Handling business disputes between partners

Starting a partnership can be a great way to get your business idea up and running. Working with a partner gives you the advantage of having someone else helping out and contributing to the costs and efforts involved in running a business.

However, business partnerships can also be breeding grounds for conflict, even if your partner is your best friend. Having a game plan for handling conflict and disputes over a business partnership could make the situation more manageable.

Get it in writing

A written partnership agreement acts as a roadmap for all parties. It outlines who has control over business decisions, each partner's responsibilities and compensation. Such agreements can also cover how the partnership may change or evolve over time. For example, outlining how the percentage of ownership will change if another partner comes on board in advance could make the decision to add another partner simpler. Such agreements can also include information on how the partnership can end.

It can seem awkward to discuss the dissolution of your partnership, but it is typically easier to have these conversations now while everyone has a level head than later when a dispute arises. Remember, a partnership agreement is just a tool to help your business succeed; this is your roadmap so take the time to make it great. While you can draft an agreement yourself, it can be smart to have it reviewed by an attorney before the parties sign. An attorney can spot any potential problems in the document and advise practical changes.

Settling disputes

When a dispute arises, you need to ask yourself and your partner if you can settle the dispute and continue your partnership. In cases of fraud or embezzlement that will probably not be an option. However, for small conflicts, simply attempting to talk about the problem and find common ground might do the trick. Perhaps your partner is concerned about how the business is functioning and feels the risk/reward ratio is out of balance.

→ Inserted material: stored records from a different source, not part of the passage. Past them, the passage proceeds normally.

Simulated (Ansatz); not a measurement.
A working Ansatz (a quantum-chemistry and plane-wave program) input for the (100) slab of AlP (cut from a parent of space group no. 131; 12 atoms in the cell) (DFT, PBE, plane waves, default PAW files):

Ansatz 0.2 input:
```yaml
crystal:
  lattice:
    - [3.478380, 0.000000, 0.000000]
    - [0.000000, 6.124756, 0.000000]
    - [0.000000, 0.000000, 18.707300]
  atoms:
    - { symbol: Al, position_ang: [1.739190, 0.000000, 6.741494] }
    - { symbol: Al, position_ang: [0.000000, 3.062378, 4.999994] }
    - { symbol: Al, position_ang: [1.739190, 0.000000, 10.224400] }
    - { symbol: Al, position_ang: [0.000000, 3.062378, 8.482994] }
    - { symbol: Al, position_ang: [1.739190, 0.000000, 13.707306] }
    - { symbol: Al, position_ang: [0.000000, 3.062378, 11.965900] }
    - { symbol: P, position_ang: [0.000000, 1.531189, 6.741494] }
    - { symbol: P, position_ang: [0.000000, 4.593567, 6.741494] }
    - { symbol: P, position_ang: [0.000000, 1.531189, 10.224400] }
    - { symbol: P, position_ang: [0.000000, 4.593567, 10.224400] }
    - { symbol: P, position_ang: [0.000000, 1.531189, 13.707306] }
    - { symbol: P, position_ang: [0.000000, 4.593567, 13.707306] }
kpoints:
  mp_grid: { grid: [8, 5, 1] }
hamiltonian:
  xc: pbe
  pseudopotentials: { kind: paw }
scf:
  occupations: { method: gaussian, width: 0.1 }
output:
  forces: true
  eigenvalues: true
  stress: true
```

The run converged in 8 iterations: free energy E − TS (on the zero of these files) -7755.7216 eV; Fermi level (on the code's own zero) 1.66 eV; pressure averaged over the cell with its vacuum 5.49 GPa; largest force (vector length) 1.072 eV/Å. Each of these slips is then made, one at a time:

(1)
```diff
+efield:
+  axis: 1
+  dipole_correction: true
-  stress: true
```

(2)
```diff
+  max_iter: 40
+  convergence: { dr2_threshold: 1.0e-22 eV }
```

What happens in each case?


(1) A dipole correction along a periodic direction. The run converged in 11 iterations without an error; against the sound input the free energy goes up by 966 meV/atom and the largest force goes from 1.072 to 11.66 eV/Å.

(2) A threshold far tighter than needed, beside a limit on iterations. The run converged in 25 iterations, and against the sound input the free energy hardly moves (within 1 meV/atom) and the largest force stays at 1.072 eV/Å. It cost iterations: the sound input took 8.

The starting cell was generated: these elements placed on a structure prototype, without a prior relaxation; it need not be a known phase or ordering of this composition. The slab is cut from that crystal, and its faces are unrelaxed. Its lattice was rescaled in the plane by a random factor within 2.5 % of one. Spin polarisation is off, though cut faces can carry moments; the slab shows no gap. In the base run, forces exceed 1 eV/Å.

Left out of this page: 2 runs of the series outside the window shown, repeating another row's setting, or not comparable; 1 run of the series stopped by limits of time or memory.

It might be best to handle this outside of working hours when there are fewer distractions. You want to focus on getting to the root of the problem rather than just winning an argument. You could also ask for outside help in the form of a mediator to help settle the dispute.

It is a good practice to periodically access your goals and review your partnership agreement. If you no longer envision the same future for your business, it may be time to consider ending the partnership. To end the partnership, typically one partner must buy out the other or both partners must agree to sell to a third party. Sometimes moving on and cutting your losses is all you can do, but first attempting conflict resolution just might save your partnership.